In an "umbrella" agency or coalition, membership may be extremely diverse in language, culture, experience, size and specific goals. To be effective, those diverse factions must be brought together.
One such agency has created a successful model for both board operations and program development to incorporate and build on diversity. The key to its success: a strong committee/task force structure powered by passion for the agency's overall mission, attributes that can be applied to all agencies, not just coalitions.
The board: Believers Wanted
"This is my favorite board," says one board member, who is also treasurer. "It is the most productive, peaceful board I've been on. There is alignment in purpose, mission and values."
The board's members are passionately committed to the "compelling" mission of the organization. "Busy people shouldn't sit on a board unless they are committed to the mission," she says. "Do not sit on a board unless it has value to you." The members of her board are not there because it's "cool" to be on a board or it will further their careers or add to their resumes.
They are believers. And that is how they are selected: by their commitment to the mission and their willingness to be hands-on and hardworking.
It is a productive board, she says, because people are engaged and willing to work with each other within the committee structure. Every board member is on a working committee. Some are inexperienced in the ways of boards and governance but they soon learn through on-the-job experience.
The executive committee is made up of board members who have acquired experience. "The executive committee is small and highly engaged and experienced," the board member says. "People are not put on the executive committee until they have been here 3 or 4 years."
The composition of the board, with representatives from constituent groups, requires that staff members do more fundraising, the executive director notes, but the board composition also ensures that the programs and priorities reflect the needs of constituents.
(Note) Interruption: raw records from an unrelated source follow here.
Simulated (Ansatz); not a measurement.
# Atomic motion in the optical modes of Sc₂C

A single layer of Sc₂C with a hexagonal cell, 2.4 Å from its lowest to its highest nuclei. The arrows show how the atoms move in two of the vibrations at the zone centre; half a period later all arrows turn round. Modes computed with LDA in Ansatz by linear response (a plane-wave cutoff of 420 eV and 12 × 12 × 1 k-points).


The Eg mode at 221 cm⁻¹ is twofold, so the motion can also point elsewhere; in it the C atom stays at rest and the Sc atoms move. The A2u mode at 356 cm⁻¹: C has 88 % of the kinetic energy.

To offset the lack of fundraisers on the board, the agency has set up a "leadership council," whose members do not want to be decision-makers but who do want to be associated with the agency and who have the connections to raise money.
The board committee structure provides:
- Single-focus attention to each aspect of the agency, such as finance or program;
- Establishment of one-on-one connections among board members;
- Integration of people from various backgrounds, such as the constituents who better understand what it is like to live in a housing project and the banker who understands the bottom line;
- Opportunity for those less experienced with board operation to learn about governance.
When the board is made up of people with widely varied backgrounds and levels of experience, training must be built into the system, the board member says. "You must offer training or it won't work, she says, adding that "[the voice of constituents] is essential." However, to have an impact as fundraisers, the board also must include the corporate voice. "Those are the people we need to influence," she says.
Her bottom line: "The happiest boards represent a broader swath of society."
Constituents: Workers Wanted
The agency's task forces are built around issues: housing, education, health care and so on. As an umbrella organization, its members represent different aspects of the community served, and vary by the size and experience of the organization itself. Members join the task force that is most important to them. But they can't be "paper members," says the executive director. Everyone is required to contribute to the agency's projects by turning up at events, contacting elected officials or stuffing envelopes.
Each task force is facilitated by a staff member, who keeps members up to date between meetings. The facilitator also provides training to members of the task force.
"We make space for new and emerging groups," the executive director says. "We provide leadership development, capacity building and training ... Policy flows out of the task forces, which are the perfect vehicles to build expertise, capacity and influence."
In exchange for hard work, task force members have a say in deciding the organization's positions and strategy, the executive director says. And they feel empowered because they are part of the successes of the larger group.
In addition, the task forces, like the board committees, build one-on-one relationships, integrate people from different backgrounds, and concentrate discussion and strategy on one area of need.
Rules of the Road
With both board committees and constituent task forces, rules apply that create the culture of the organization; it is a culture that unites people.
- Accommodate differences, whether in language, culture, or experience.
- Encourage everyone to speak up.
- Everyone works.
- Hold people accountable for their commitments, whether it is to bring 2 people or 200 people to an event.
- Recognize effort.
- Make sure participants realize they are part of something larger than themselves; keep them informed about all the organization's projects, not just the one they are working on.
More information on board culture, click here.
The role of funders, according to the board member, is to support capacity building and to be open to new ideas from within the grantee organization. Do not, she cautions, impose your agenda as a funder on an grantee. The executive director adds that capacity-building grants pay for "the most pressing things," such as board and task force retreats, the very things that foster a productive culture and make it possible for many voices to be heard.